It came as something of a shock to me a few years to hear that there are some people who have mixed feelings about celebrating the Jewish festival known as Passover (Pesach). For someone like myself who quite likes eating matza this seems strange. But then I remember how things used to be.
In my childhood Pesach was always a time of excitement and renewal. Some time beforehand, my mother, my two younger sisters and I would undertake the long journey by underground from the London suburb where we lived into ‘town,’ i.e., Oxford Street, to buy new clothes for the festival. This invariably involved a lot of walking (Oxford Street itself is several miles long), gazing longingly into shop windows and eventually trying to find some garment (coat, dress) suitable in price, size and style to suit our various tastes. Sometimes this involved getting new shoes as well. All this must have represented a considerable financial burden for our parents, whose income was modest by any standard. But getting new clothes for the festival was considered essential.

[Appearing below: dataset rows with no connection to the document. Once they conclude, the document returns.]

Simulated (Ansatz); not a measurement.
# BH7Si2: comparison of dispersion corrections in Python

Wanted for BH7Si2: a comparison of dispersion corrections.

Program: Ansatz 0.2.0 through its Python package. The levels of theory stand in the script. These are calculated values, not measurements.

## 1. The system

Most important, at least for our parents, was the process of cleaning and preparing every nook and cranny of the house so that not a single speck of dust or crumb of food was left. Everything had to be pristine clean, so much so, in fact, that all our crockery and cooking utensils were packed up and put away so that different ones, which had themselves been packed up and put away at the end of the festival the previous year, could be brought out. As well as the interminable cleaning and scrubbing operations, this involved endless trips up and down the stairs to the attic where the Passover things were kept to bring them out and reinstall them. Equally, the everyday dishes and utensils had to be put away in the same fashion.
My poor parents hard to work long into the night to achieve all this. No sooner was all this done, however, than in something akin to a logistical nightmare my mother had to embark on a marathon of cooking and baking in preparation for the impending Seder meal, the massive family dinner that involved providing all the ritual dishes that symbolized aspects of the Exodus story (bitter herbs to remind us of the bitterness of slavery, haroseth, a mixture of apples, wine and nuts commemorating the cement used to bind the bricks together, a hard-boiled egg to symbolize mourning and the circle of life, etc., etc.). Incidentally, any pictorial depiction of Jesus’ Last Supper, i.e., the Seder, in which bread features is by definition a historical travesty as Jesus was an observant Jew and would not have dreamt of eating leavened bread on that occasion.
To make matters worse, ever since the Jews were sent into exile by the Romans, the custom in the diaspora was to hold the Seder twice, as there was no way of knowing which was the correct Hebrew date. Nowadays we know, but the custom has become entrenched nonetheless. That is at least one good reason for moving to Israel, where there has always been only one Seder.
On the actual evening, once all the preparations are over and the ritual reading of the Haggadah, which recounts the sequence of events interspersed by prayers of devotion and praise for the miracle of the escape from bondage by the Children of Israel and even some rabbinical exegesis, all present partake of the traditional unleavened bread (matza) and the other ritual foods, followed by a sumptuous meal, which taxes everyone’s digestive system to the utmost and whose preparation has generally left the long-suffering housewife close to a state of exhaustion.
As devout and observant Jews, my parents and their parents before them did not question the necessity of adhering to every jot and tittle of the traditions and requirements. But I was born into a time when the existence of Israel as an independent Jewish state gives me the option of being Jewish without having to be observant and incurring the displeasure of the community. I feel that I am truly fortunate.